The second strategy involves the recognition that there’s nowhere to go and nothing to get. Everything is perfect exactly the way it is. You’re exactly where you’re supposed to be. If you wholeheartedly accept that possibility, a big relax can happen. And from this relaxation, an openness and receptivity to what is appears. From this openness, with no effort, you find yourself in the place you thought you had to work so hard to get to. Freedom: It was here all the time.
Many people choose the hard-work-and-struggle strategy. And if you’re one of them, all I can say is, good luck.”
~ from “Happy Yoga” by Steve Ross
Lately, I’ve been confined by the first strategy mentioned above. The hard-work-and-struggle. I’ve been stressed and unhappy and very rarely able to truly relax. I never feel as if I am good enough. I want to do more, have more, and be more.
What a sad way to live.
While I advocate the importance of dreaming dreams and following those dreams, I’d like to remind myself and my friends that we must not get too caught up in our dreams for the future. Otherwise we risk sacrificing our happiness in the present moment.

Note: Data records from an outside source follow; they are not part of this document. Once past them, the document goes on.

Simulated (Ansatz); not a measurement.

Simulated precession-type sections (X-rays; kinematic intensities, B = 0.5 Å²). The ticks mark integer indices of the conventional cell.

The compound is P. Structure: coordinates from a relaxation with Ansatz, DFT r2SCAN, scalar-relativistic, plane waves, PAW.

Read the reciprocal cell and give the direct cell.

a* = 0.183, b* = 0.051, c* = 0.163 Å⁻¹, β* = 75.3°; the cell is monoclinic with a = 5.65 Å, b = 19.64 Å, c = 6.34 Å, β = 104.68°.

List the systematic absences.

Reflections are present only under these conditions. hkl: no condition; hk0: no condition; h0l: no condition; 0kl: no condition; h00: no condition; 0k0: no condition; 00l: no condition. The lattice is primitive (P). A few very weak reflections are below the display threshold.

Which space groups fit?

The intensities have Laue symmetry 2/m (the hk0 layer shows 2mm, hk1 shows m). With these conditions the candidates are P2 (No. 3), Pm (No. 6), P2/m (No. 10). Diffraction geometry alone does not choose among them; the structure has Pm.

The best dream is the one that embodies my life today. Once upon a time, I dreamt of a loving relationship and children and now, this is what I have. Why do I focus on the dreams I have yet to achieve? It would be better if I could simply file away those dreams for the future and let them come true on their own. It’s happened before. Like when I fell in love with my husband. I wasn’t searching, I just stumbled upon him.
In letting go, we let things happen.
From now on, I choose the second strategy. I choose to recognize that I am exactly where I am supposed to be.
A devoted mother and stepmother.
An adoring wife.
A struggling entrepreneur.
An aspiring writer.
A loving friend, daughter, and sister.
A healthy woman striving to raise a healthy family.
Exactly who I am supposed to be right now. At this age. On this day. At this moment in time.
Can you relate to one or both of these strategies toward freedom? Do you accept that you are where you are supposed to be right now?